Pebbles Group Owner Documentation¶
This document is intended to be for the group owners in Pebbles.
This document aims to be as brief as possible and link to relevant parts of the more comprehensive documentation and relevant artefacts.
Terminology¶
- group
- is a rights management unit: the regular members of a group have access to the same set of blueprints
- blueprints
- are a set of instructions to provision a resource. A group owner or group admin can create blueprints and make them visible to their group.
- group owner
- is an individual who has the rights to create groups. each group must have an owner. In academic projects the group owner is typically the professor or the principal investigator. A group owner has accountability for the resources that a group uses. Group owners can also do everything a group manager does.
- group manager
- is an individual who can create and enable and disable blueprints to regular group members. They are expected to be teaching or research assistans, junior researchers etc.
- blueprint templates
- are created by the admins. A blueprint is created using a blueprint template.
- admins
- are people who maintain the Pebbles installation. The much more comprehensive admin documentation covers things admins should know about
- drivers
- are the integrations Pebbles has with different resource providing systems, such as OpenStack, OpenShift or our custom DockerDriver
- ephemeral blueprints
- some resources are ephemeral, i.e. all data on disk disappears when the resource expires
- persistent blueprints
- instances tagged with peristent are the opposite of ephemeral: the disk is persisted in one way or another for at least some time.
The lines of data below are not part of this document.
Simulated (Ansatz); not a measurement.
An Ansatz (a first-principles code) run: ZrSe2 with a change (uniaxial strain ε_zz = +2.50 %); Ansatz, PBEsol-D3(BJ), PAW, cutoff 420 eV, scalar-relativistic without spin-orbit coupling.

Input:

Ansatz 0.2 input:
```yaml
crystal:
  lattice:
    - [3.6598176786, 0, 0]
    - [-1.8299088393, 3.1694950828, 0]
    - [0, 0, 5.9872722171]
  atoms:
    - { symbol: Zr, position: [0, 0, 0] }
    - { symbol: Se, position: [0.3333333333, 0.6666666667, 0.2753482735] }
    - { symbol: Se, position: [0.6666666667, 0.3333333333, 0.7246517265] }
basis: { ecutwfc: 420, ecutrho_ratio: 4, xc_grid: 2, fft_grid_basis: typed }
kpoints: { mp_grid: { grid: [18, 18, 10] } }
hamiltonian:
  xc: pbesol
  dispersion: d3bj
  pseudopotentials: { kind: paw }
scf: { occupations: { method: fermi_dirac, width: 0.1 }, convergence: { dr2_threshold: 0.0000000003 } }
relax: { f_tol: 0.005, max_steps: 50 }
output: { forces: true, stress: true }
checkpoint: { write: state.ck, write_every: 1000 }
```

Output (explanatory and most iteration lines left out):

Typical End-User Use Case¶
- User logs in to Pebbles using SSO
- User is given a join code for a group
- User pastes/types the join code into Pebbles
- User locates a Blueprint (called a resource in the user UI because they don’t need to know what blueprints are)
- User starts a blueprint
- User uses the resources provided by the blueprint
Creating Blueprints¶
First a Pebbles admin has to create a blueprint template. How to do so is not covered here but you can contact your admins to make requests.
- Go to Blueprints tab
- Select the BlueprintTemplate which you wish to use and click Create Blueprint
- select the for which the blueprint will be made available
- Fill in other variables
- Click Create
- Activate the blueprint by clicking Activate
The configurable variables depend on what fields the admins have made available for editing. Environment variables are available to the process started inside the container so they can be used to configure the processes in case the software supports
Bootstrapping environments¶
Most of the time it is desirable to have some pre-downloaded data or code files present on the system. For a university course you might download the templates.
The builds/scripts directory of notebook-images contains the scripts run at the start of containers. The bootstrap/ directory contains examples of how to use the files. If you have multiple files and/or repositories then it is suggested that you download a shell script and execute it in the background. The script can be downloaded from anywhere as long as it is publicly available on the Internet.
Note:
- if you have a persistent volume then if you blindly download things you may override any changes a user made on the disk. Write your shell scripts accordingly.
- the peristent disk is shared by all Blueprints on the same back-end so you should have your data inside a subdirectory
- most blueprints are containers which run as a pseudorandom UID for the
user - both Jupyter Notebooks and RStudio support running an HTML-based shell so
you can try out your commands before
The suggested workflow is:
- boot a clean blueprint with no startup script
- using the editing features in Jupyter notebooks / RStudio server edit a shell script file
- debug running the shell script in the clean blueprint
- when you are satisfied upload the file somewhere and set the system up to download and run it automatically
Environment variables¶
The containers built from notebook-images all understand common environment variables
- AUTODOWNLOAD_URL
- A URL to be downloaded as a file to the local system, e.g “http://example.org/example.sh“
- AUTODOWNLOAD_URL_FILENAME
- A target name for the URL, e.g. “data.zip”
The Jupyter notebooks containers additionally have
- AUTODOWNLOAD_EXEC
- The name of a file to execute before starting Jupyter notebooks. If the script is essential for starting the notebook(s) then it should be run with AUTODOWNLOAD_EXEC.
- AUTODOWNLOAD_EXEC_BG
- The name of a file to execute in the background just before starting Jupyter notebooks. If your script e.g. loads data over a slow network connection and that data isn’t needed for the first 15 minutes, AUOTODOWNLOAD_EXEC_BG is a good alternative.
AUTODOWNLOAD_URL=https://example.com/~user/scripts/prepare.sh
AUTODOWNLOAD_EXEC=prepare.sh
Or a more complex example that forces the name of the downloaded artefact and runs it in the background.
AUTODOWNLOAD_URL=https://example.com/~user/scripts/nonsensical_name.sh
AUTODOWNLOAD_FILENAME=bootstrap_slow.sh
AUTODOWNLOAD_EXEC_BG=bootstrap_slow.sh
Git¶
Git wants to always know who the user is. Specifically it needs a username and an email address. The UID in containers is a pseudorandom number and not
available in the local /etc/passwd, which confuses git.
The workaround is to set
- GIT_COMMITTER_NAME
- A human-readable name.
- GIT_COMMITTER_EMAIL
- Something that looks like a valid email address.
Using HTTPS urls is preferred over using SSH for GitHub/GitLab. Note that if the user has two-factor authentication enabled in GitHub they will need a token to use the HTTPS interface.
Root Privileges¶
Most blueprints won’t run the bootup script with root privileges for security reasons. In some rare cases this cannot be avoided. In those cases the user should be able to use sudo to become root.
It is recommended to do all configurations and installation as the user whenever possible.